New Hampshire, USA — Earlier this year GE launched its new 2.5-120 wind turbine targeting low-wind-speed sites (7.5 m/s average wind speed, for IEC Class III and DiBT WZ2 environments), offering what it says will be better efficiency (25 percent) and power output (15 percent) than its current model, the 2.85-103.
The new system is now installed at a test site in Wieringermeer, The Netherlands (about 50 km north of Amsterdam), where it will be tested and validated through this fall.

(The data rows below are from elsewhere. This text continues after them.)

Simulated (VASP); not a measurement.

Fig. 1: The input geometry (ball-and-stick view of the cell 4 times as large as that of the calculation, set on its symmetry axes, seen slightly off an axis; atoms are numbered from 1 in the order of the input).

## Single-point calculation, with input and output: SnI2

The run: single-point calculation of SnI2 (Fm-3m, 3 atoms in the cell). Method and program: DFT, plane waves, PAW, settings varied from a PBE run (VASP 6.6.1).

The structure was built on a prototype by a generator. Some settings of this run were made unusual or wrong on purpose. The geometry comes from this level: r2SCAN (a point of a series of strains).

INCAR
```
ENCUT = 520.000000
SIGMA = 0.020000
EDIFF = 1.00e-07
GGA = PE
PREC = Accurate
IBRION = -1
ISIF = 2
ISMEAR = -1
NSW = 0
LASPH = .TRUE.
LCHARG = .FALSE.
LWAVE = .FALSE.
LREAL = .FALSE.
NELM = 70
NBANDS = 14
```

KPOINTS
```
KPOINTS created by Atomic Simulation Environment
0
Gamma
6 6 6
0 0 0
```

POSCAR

GE touts its new turbine’s pedigree as not just intelligent or smart, but downright “brilliant” due to its utilization of the “Industrial Internet” to help manage the intermittency of wind-produced energy, explained Keith Longtin, GM of wind products at GE, in an interview when the turbine was first announced. The system analyzes tens of thousands of data points per second with sensors on the turbines tracking everything from wind speed and direction to blade pitch, communicating with other turbines to share and compare performance data and more intelligently support voltage. “If the turbine knows what’s going on with other turbines, it may not have to shut down,” he explained. That also could expand to wind farms communicating with each other, across grids and county lines with different regulations.
That communication should also save time and money on the servicing side. If a turbine does indeed require maintenance, data about the problem is sent to the service technician who can figure out what parts to bring to specifically address a problem — or whether an on-site fix is required at all.
The turbine integrates a small amount of energy storage (100-350kW) and “some forecasting algorithms” to predict power output in 15-30 minute stages. That’s not overnight arbitrage on a megawatt-scale, but it does serve to “strengthen the grid for a short period of time,” Longtin explained.
It’s the “next chapter of where we’re taking the business,” he said.
The 2.5-120 is also taller than other turbines at 139 meters, with 120-meter rotors and 58.7-meter blades. Capacity factor exceeds 45 percent, which in a ~7 meters/second environment translates to more than 10 GWh/year, according to Longtin. (Power generation starts at 3 m/s, he noted.)